Monday, October 03, 2005

Thoughts on the airline industry vs. the railroads

WorldNetDaily: Southwest Airlines: When mercy trumps accountability:

"Several years ago an analyst added up the cumulative profit of the publicly held airlines that had existed up to that time. The result of the computation was approximately zero. Consequently many investors, such as the redoubtable Warren Buffet, have concluded that the airline industry is not worthy of their investment dollars."

The point of Gerald R. Chester's article for Business Reform magazine is to criticize Southwest Airlines for its policy of avoiding discharging workers. Considering that he levies this complaint against the best performing company in the industry is a question for another time. What intrigued me was the paragraph quoted above.

As someone who hates air travel (for the same reason I hate buses, the seats are uncomfortable, the air is stale and the trip is noisy) and likes train travel, but does little of either (I'd go to Europe if you could drive there), it always irritates me when my fellow rightwingers single out Amtrak for condemnation as a wasteful, subsidized form of transport and say nothing of the subsidies that keep the airline industry afloat (and only just barely, at that) - at least partly at the expense of rail travel.

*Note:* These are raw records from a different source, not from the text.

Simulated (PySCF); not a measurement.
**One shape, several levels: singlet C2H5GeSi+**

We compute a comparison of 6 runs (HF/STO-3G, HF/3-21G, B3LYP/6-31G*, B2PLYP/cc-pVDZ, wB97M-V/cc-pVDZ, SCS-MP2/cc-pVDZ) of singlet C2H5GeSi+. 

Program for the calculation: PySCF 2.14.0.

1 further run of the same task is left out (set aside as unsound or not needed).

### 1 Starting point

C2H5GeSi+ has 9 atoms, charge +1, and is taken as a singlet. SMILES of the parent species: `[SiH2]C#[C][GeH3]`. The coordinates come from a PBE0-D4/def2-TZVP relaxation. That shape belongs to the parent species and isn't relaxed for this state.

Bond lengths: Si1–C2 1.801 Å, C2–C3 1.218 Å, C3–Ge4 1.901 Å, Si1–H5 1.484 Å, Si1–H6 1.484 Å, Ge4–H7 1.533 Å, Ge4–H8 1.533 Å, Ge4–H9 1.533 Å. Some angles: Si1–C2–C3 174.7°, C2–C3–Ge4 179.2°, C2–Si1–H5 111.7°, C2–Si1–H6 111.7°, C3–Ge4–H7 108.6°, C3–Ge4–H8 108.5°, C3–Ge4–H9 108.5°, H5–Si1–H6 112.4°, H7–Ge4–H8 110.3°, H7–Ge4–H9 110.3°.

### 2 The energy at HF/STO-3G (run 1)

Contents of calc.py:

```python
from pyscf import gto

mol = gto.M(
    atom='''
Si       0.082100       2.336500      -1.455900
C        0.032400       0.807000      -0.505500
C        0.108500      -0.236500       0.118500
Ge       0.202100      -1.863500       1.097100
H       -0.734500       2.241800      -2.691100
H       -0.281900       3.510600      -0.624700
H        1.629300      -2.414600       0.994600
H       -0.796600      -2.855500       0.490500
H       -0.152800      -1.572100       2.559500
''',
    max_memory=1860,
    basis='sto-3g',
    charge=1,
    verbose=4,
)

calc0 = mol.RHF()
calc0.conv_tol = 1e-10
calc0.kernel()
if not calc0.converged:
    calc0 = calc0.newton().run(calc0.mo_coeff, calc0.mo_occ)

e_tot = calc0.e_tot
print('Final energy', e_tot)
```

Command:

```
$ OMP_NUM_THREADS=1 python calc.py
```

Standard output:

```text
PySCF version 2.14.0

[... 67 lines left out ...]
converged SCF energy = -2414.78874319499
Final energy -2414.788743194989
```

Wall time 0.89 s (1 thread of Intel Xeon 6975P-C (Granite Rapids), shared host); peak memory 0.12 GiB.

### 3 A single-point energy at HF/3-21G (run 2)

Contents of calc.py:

Of course, part of the problem is that a large amount of air travel subsidization is not done by the federal government and involves no appropriations even from the states and localities shouldering the burden, so it is hard to get good numbers. But consider what it means financially if a metropolitan airport operated by a local government or some state or local authority occupies hundreds of acres of valuable real estate which goes untaxed. Even if the authority makes some payment in lieu of tax (PILOT), it is seldom comparable to what the assessed value of that land would be if it were occupied by homes or businesses. Meanwhile, railroads pay taxes on real estate (sometimes based on track miles or other measures rather than acreage) which indirectly enter into the cost to Amtrak to operate on their tracks.

I'm not going to extend this analysis here, just a thought made more relevant by the recent hurricanes. One essay I read asked why Amtrak wasn't used to evacuate N.O. - and the answer is it could have helped a little if anyone (the governor or mayor) had asked in a timely manner, but passenger rolling stock is limited in that region. Another recent article (which I blogged recently) had to do with urban evacuation plans, especially for New York City. Railroads were mentioned as an important part of some of those plans.

You won't have trains to do much of the heavy lifting in future emergencies if we get out of the passenger business now. Most urban rail systems have little or no capacity to move people outside the city and maybe its close-in suburbs. That's another reason we ought to think carefully before pulling the plug on inter-city rail transport. Of course, we could maintain a strategic fleet of passenger coaches and use the freight roads to move them in emergencies, but I suspect that would be more expensive and we would lose most of the facilities for embarking and disembarking passengers.